I suppose it can't actually have been a great line as I don’t remember which brand, but hey-ho, I thought it was time to let my good friend 'intuition' take a bow.

When it comes to developing great marketing, how much should we respect the I-word?

Old friends will know I’m no great fan of towering structures of ornate marketing strategy – I instinctively believe (yes, my intuition tells me) that the best marketing ideas are really very very simple. And sometimes intuition should take the lead.

To illustrate my point, I thought I’d call on two ancient case histories of creative development around two big brands: Nike and The Sunday Times. Both involve the creation of a central communications idea, and both are very much alive today after two decades.

The former I had nothing whatsoever to do with, other than that I worked in Nike’s European agency (suprisingly, Grey Advertising in those days), while the latter I helped create.

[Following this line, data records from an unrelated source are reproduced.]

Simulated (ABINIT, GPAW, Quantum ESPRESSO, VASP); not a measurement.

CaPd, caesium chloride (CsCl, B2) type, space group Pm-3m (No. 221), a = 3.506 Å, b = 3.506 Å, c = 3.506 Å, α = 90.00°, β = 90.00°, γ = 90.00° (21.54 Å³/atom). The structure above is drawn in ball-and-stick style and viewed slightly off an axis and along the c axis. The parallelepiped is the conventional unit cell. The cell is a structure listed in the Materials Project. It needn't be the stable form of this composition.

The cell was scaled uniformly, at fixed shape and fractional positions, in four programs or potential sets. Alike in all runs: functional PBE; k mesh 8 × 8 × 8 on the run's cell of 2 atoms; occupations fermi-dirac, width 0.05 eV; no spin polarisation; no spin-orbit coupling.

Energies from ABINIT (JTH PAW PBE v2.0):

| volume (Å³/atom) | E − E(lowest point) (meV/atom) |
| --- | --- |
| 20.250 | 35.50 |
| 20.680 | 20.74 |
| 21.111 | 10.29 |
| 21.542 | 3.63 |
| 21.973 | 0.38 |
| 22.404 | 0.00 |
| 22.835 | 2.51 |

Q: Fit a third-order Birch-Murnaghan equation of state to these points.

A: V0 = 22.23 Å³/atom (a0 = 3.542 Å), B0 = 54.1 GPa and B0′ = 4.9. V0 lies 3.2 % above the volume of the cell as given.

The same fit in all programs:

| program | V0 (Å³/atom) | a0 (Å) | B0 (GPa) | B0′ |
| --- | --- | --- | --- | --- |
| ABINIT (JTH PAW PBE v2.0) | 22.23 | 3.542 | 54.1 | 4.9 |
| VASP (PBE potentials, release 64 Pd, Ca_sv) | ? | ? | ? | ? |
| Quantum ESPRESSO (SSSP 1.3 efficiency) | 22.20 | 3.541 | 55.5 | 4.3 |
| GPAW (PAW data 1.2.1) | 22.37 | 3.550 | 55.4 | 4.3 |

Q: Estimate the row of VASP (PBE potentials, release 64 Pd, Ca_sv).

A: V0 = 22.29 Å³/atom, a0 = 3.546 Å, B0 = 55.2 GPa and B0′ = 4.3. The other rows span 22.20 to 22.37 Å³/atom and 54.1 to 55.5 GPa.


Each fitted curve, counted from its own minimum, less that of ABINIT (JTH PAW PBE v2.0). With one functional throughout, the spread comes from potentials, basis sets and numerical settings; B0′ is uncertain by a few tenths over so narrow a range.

It was '87 or thereabouts (does anyone really remember the 80s clearly?!) and Nike were looking for a new global theme or line. ‘There is no finish line’ had been their mantra, but it was inextricably linked to their running heritage, and the handful of Oregon guys who’d sold Japanese running trainers out of the back of a Volkswagen Bug.

Nike had got bigger and diversified into tennis, basketball, cricket, football and beyond, and the new line had to be comfortable in new sporting arenas.

Nb: This and other anecdotes are brilliantly detailed in “Swoosh, the unauthorised biography of Nike and the men who played there“, a superb read: (http://www.amazon.com/Swoosh-Unauthorized-Story-Played-There/dp/0887306225/ref=pd_bbs_sr_1?ie=UTF8&s=books&qid=1205331322&sr=8-1)

All Nike agencies worldwide were put on alert to come up with the new thought, so yours truly and myriad others had a go at cracking an unbelievable challenge. I wish I still had the Creative Brief, but the idea was to capture the essence of rebellion and kick-butt ‘can-do-ness’ the brand symbolised. Its ambassadors then were gung-ho characters like Botham and McEnroe – it was a much less sanitised Nike than the one of Sampras and now Tiger.

We all spectacularly failed – I wish I still had my hopeless efforts so we could laugh at them – and the search became ever more desperate.

Finally, Messrs Wieden & Kennedy of Nike’s Oregon agency (now a world player and still Nike’s core agency) were sitting in the office of the late and great Rob Strasser, Nike’s original Marketing Director, all 300 lbs of him - many of the early Nike types were nothing like the buff stereotypes you might expect.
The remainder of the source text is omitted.